You can almost sense when technologies are about to be disrupted.

Take the internal combustion engine used in automobiles.

For about a century the petrol and diesel motors in our cars have experienced incredible improvements, we can talk about 10x increase in energy efficiency, and don’t get me started with reliability, noise and air pollution.

Even in the last 15 years we have seen dramatic changes, like turbocharged diesel engines in sport cars, common rail direct fuel injection, with electronics and firmware keeping the fuel consumption always optimized.

Diminishing Returns

Yet it seems that reducing fuel consumption further, even a measly 5% or 10%, will require enormous efforts.

In high-end cars we start to see byzantine solutions, like reducing floor clearance at highway speeds to improve aerodynamics, closing partially the front grille to reduce drag while having enough engine cooling, “smart” management of pumps and air conditioning, and so on…

We are clearly in “diminishing returns” phase of the innovation cycle. Actually the engine system itself is already fully optimized; today fuel efficiency improvements come from the rest of car.

We are getting close to the hard limit. Thermodynamic cycle of combustion engines allow for a fuel efficiency of 25% to 30% at most. End of story.

Electric cars, on the other side, will soon be mainstream starting at 80% efficiency. (Producing electricity efficiently is another story, but let’s stay focused on our topic)

The State of Art for H.264 video in DSLR Cameras

I can almost sense that H.264 video encoding is at the same point in its technological cycle as combustion engine.

Today we are pulling almost 100% of its potential.

Just as combustion engine efficiency is limited by the laws of thermodynamics, H.264 encoding efficiency is limited by a standard approved in 2003. It has received amendments over the last decade, but the efficiency of the codec can’t improve significantly unless you redesign it.

First H.264 encoding chips didn’t have all the bells and whistles that Advanced Video Coding standard allows for.
For example, CABAC entropy encoding is about 10% more efficient than CAVLC, but makes chip design more complex.

This improvement in H.264 is the equivalent of common rail direct injection.

Then some manufacturers started to use different H.264 encoding settings depending on light, for example 3 possible settings for low light, interior and outdoor.

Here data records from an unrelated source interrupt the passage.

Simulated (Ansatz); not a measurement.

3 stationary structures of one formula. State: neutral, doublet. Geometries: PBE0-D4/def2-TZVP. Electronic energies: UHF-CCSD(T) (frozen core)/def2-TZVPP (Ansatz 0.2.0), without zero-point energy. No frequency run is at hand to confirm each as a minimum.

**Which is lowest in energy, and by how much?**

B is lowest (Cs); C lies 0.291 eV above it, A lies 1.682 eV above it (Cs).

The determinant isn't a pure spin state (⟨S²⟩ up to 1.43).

Canon introduced this optimization in cameras with DIGIC 5+ chip, starting with EOS 5D Mark III in 2012.

It consists in offering 3 different H.264 encoder configurations (called Picture Parameters Sets or PPS), each with a different value for a parameter called pic_init_qp_minus26.

The H.264 specification doesn’t shed too much of a light on what this parameters stands for:

pic_init_qp_minus26 specifies the initial value minus 26 of SliceQPY for each slice. The initial value is modified at the slice layer when a non-zero value of slice_qp_delta is decoded, and is modified further when a non-zero value of mb_qp_delta is decoded at the macroblock layer. The value of pic_init_qp_minus26 shall be in the range of -(26 + QpBdOffsetY ) to +25, inclusive.

In layman terms, this tells the encoder to encode with more detail the shades of color that dominate the picture, and thus avoid color banding: Image quality is slightly improved while keeping same bitrate.

This is like fine tuning the automatic transmission to optimize fuel efficiency.

Lumix GH4 seeking optimal H.264 video encoding

But there’s still a problem: at the time you start recording, the camera has to pick one of the possible H.264 encoding settings and stick with it until you push STOP. This is not optimal if you walk from interior to outdoor while camera is recording!

This is where Panasonic engineers made a smart contribution:
GH4 cameras also use several PPS, but they dynamically change the active PPS frame by frame to always use the settings that will yield optimal image quality.

Not only that: instead of playing with pic_init_qp_minus26, they use a more fine-grained method to get optimal quality called Picture Scaling Matrix.

Lumix GH4 engineers have used all the tricks in the H.264 encoding playbook to achieve optimal video quality.
There’s no much room for improvement for future H.264 cameras.

The Lumix GH4 is a serious contender to be remembered as a top DSLR camera of the H.264 era, just as the Leica M6 for rangeviewer film cameras.

Disruption Ahead: H.265

HEVC (H.265), the new standard for video encoding, promises a 50% economy in bitrate at constant quality over H.264.
Let’s see how the transition plays out in the next months. The whole industry has yet to start adopting the new standard.

If this is any indication of what is coming, last month we have received our first corrupt H.265 video from a Samsung Gear 360 camera.

Our tools are not yet ready to detect and repair H.265 routinely, but we already have some prototypes running in-house to address such repair requests and we will be ready for when the H.265 deluge starts.

For the moment, H.265 is only present in specialized markets (surveillance, IP cameras) and in new Samsung products (Gear 360, NX series).